Wednesday, August 31, 2011

asynchonous execution for databases, using places

I added asynchronous execution to my database library yesterday using Racket's places. The coding part took about an afternoon and part of an evening. The new code is a bit less than 300 lines, most of which is boring serialization and deserialization code, some of which will go away soon.

My database library contains two wire-protocol connection implementations (for PostgreSQL and MySQL) and two FFI-based connection implementations (for SQLite and ODBC). The wire-protocol implementations are more work, but they just use I/O ports, and Racket handles I/O pretty well. On the other hand, the entire Racket VM stops during an FFI call, because Racket threads are green threads.

Having all threads stop execution for FFI calls isn't much of a problem if the FFI calls are all short. If the FFI call is "execute this SQL statement," on the other hand, that can cause serious problems with responsiveness. (Of course, it still depends on how long the SQL statement in question takes to execute.)

ODBC provides the ability to execute some operations asynchronously—in theory. In practice, of all the drivers I had available on my development machines, only the DB2 driver actually supported asynchronous execution. Furthermore, the way one performs an asynchronous call—repeatedly calling a function with identical arguments until it returns something different—plays poorly with GC'd languages, where keeping memory locations identical from call to call requires more effort than it does in, say, C. In short, ODBC's asynchronous execution doesn't solve the interactivity problem.

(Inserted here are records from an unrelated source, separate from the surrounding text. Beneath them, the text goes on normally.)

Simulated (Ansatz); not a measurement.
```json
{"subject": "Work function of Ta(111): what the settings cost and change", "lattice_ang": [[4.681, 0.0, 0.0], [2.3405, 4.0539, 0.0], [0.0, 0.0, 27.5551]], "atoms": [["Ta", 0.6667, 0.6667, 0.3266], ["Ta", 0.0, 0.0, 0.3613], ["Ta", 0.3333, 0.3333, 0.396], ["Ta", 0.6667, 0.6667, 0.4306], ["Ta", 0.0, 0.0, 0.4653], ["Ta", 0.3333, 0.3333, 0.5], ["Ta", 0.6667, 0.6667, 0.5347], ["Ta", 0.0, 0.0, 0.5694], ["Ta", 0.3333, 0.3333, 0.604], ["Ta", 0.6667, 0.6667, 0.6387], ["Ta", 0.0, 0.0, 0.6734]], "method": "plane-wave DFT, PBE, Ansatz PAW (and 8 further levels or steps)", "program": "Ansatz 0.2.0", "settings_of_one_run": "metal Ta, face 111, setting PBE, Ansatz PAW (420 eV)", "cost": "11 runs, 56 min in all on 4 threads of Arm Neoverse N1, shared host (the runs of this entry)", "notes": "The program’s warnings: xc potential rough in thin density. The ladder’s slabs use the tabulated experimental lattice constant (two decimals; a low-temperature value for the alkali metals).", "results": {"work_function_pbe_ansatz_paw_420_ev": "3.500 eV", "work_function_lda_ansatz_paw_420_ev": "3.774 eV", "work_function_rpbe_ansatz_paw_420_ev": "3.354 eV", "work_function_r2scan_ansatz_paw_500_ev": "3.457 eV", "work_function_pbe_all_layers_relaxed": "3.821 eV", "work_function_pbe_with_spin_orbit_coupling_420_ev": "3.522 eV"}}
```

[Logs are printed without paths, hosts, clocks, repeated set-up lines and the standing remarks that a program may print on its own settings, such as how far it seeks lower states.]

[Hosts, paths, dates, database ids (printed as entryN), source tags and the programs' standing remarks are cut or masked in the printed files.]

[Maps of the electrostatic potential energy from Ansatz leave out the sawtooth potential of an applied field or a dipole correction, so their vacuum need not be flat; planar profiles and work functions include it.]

Racket actually has multiple kinds of concurrency. In addition to (green) threads, Racket also has "futures" (true concurrency if it's not too much trouble, everything shared) and "places" (true concurrency for sure, almost nothing shared, message passing). You can't send higher-order data (functions, objects, etc) between places (rather, you would have to be clever about it), but database connections traffic in mostly first-order data structures, so it's relatively easy to create a connection proxy that dispatches to a real database connection running in a difference place.

The one exception, the single kind of higher-order data used by connections, is the prepared statement object. But it's possible to proxy those using a hash table and finalizers. (Actually, prepared statements use finalizers already to clean up resources, and the clean-up code is in the connection class, so I didn't even need to create a new prepared statement class.)